But Fischer is developing a technology to finally close this gap. For the first time ever, terahertz (THz) radiation will make it possible to inspect multi-layer coating systems without damaging them – even when they are on plastic substrates. This method is called terahertz TDS (Time Domain Spectroscopy).
Measuring with terahertz – how does it work?
The terahertz radiation in use here is made up of electromagnetic waves with frequencies ranging between 100 GHz and 4 THz. That means: shorter than microwaves but longer than light waves. Only recently efficient emitters and detectors for this frequency range have become available.
The special feature of THz radiation is that it penetrates many kinds of paints and coatings. Fischer harnesses this transparency to measure the thickness of the layers. Similar to measuring thickness with ultrasound, the THz radiation is partially reflected at the transitions between layers: the "echoes" arrive at the detector with a slight delay. From this, the Fischer software can determine the thickness of up to four layers – the measurement itself takes only a second.
The terahertz pulse penetrates the coating and is reflected at the material boundaries. From the delay time of the various reflections, the software calculates the thickness of each layer
How does terahertz compare?
Even now, though still in development, the accuracy of the terahertz method is impressive: on a measuring spot of less than 2 mm, it is possible to measure layer thicknesses of 5-10 μm. In contrast to magnetic induction, which has a similar resolution, terahertz offers 10 times better repeatability, or 1‰.
In measuring a wedge cut, terahertz compares favorably to established methods such as microscopy and magnetic induction
Since the paint layers are transparent to the THz radiation, the rays do not influence the coating. This makes the measurement entirely non-destructive.
Terahertz is much less energy-intensive than X-radiation and therefore harmless. THz devices can thus be used in the open and require no radiation protection.
Unlike magnetic induction and ultrasound, terahertz is non-contact, so it is even possible to measure wet paint.
No calibration needed
While thickness measurement with ultrasound is based on a principle similar to terahertz, it requires complex calibration. Fischer's THz system, on the other hand, can be used on simple coatings without any calibration at all. All the requisite readings are taken in a single step.
Before analyzing multiplex paint finishes, each layer is measured individually. The device saves all the relevant values. Should the same paint be encountered again, there is no need to "re- calibrate" it.
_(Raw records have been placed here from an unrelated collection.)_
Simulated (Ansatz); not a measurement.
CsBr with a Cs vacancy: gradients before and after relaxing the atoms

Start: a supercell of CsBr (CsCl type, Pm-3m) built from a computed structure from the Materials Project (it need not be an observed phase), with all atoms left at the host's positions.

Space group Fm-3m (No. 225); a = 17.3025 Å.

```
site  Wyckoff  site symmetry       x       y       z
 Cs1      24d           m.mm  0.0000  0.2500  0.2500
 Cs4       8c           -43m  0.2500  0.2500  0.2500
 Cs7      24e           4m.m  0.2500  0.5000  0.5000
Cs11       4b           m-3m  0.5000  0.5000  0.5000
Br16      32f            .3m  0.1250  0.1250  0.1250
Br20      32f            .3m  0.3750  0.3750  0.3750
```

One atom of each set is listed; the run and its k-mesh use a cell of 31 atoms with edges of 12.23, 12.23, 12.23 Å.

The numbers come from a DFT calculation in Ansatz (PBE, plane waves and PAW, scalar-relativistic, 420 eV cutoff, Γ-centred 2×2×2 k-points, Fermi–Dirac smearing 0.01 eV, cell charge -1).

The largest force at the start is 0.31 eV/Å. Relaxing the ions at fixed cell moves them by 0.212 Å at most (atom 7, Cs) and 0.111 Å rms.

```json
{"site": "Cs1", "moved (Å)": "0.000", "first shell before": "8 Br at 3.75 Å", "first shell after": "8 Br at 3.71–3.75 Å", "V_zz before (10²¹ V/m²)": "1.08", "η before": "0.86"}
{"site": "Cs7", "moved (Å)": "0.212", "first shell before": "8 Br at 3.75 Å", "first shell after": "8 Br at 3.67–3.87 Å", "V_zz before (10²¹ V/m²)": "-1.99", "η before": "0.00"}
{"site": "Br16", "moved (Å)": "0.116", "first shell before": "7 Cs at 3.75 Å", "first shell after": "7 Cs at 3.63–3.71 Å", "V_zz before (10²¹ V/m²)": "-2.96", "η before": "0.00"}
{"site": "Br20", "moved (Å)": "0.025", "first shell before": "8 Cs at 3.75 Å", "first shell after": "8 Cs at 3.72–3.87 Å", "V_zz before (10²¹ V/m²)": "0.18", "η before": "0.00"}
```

Terahertz – method of the future
The first THz system is being designed specifically to measure multiple layers. Together with automakers and lacquer manufacturers, we are developing solutions for integrating this technology into production processes.
But that does not come close to exhausting the method’s potential! Many substances absorb THz radiation in ways that are characteristic for them alone. This opens up a wide variety of other possible applications in the future.